Installation has been tested on OS X and Arch Linux.
Added conversion of README.md to ReStructured Text format in order required by PyPI.
Updated the README

Bugs Fixed¶

Fixed a bug where the wrapper for the suffix array code was not detected properly.

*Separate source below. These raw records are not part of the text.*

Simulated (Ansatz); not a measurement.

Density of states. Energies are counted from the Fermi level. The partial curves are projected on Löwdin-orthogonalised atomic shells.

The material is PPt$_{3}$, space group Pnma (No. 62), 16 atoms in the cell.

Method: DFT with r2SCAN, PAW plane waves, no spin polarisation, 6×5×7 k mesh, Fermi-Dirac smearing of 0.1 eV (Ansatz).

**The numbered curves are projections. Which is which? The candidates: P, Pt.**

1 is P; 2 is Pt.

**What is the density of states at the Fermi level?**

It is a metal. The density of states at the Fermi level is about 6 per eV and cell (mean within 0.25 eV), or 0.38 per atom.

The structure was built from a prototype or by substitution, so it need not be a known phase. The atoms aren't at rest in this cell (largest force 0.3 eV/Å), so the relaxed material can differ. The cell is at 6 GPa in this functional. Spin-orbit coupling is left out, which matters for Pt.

Version 1.1.0 (2015-09-29)¶

New Features¶

random access to FASTA files if a matching fasta index file (fai-file) is available

Doc: random_access()

Example:

import dinopy
far = dinopy.FastaReader("foo.fasta", write_fai=True)  # if no fai file is found, will create one

# accessing subsequences of chromosomes
seq1a = far.random_access('chromosome_I', 21, 36)  # subsequence from index 21 (inclusive) to 36 (exclusive) in chromosome_I of 'foo.fasta'
seq1b = far.random_access(0, 21, 36)  # supports both access by chromosome name and by index
seq2a = far[('chromosome_I', 21, 36)]  # syntactic sugar
seq2b = far[(0, 21, 36)]  # → seq1a == seq1b == seq2a == seq2b
seqs = far[[(0, 21, 36), (1, 2, 3), ('chromosome_II', 6, 12)]]  # lists are okay, too

# accessing chromosomes
chromosomes1 = far[0]  # will return the whole first chromosome
chromosomes2 = far[[0, 2]]  # will return the first and the third chromosome
chromosomes3 = far[['chromosome_I', 2]]  # mixed mode works, too. chromosomes2 == chromosomes3 iff 'chromosome_I' is the first chromosome in 'foo.fasta'

linear time suffix array computation of byte-sequences using SAIS

Doc: dinopy.processors.suffix_array

Example:

from dinopy.processors import suffix_array
sa = suffix_array(b"mississippi$")
print(list(sa))  # [11, 10, 7, 4, 1, 0, 9, 8, 6, 3, 5, 2]

Other changes¶

Always assume ‘\n’ as line separator where manual checks occur. Note that lines are stripped off of their line separators using rstrip anyway.
Added AUTHORS.rst with affiliation information.
General comment and test cleanup.
More tests!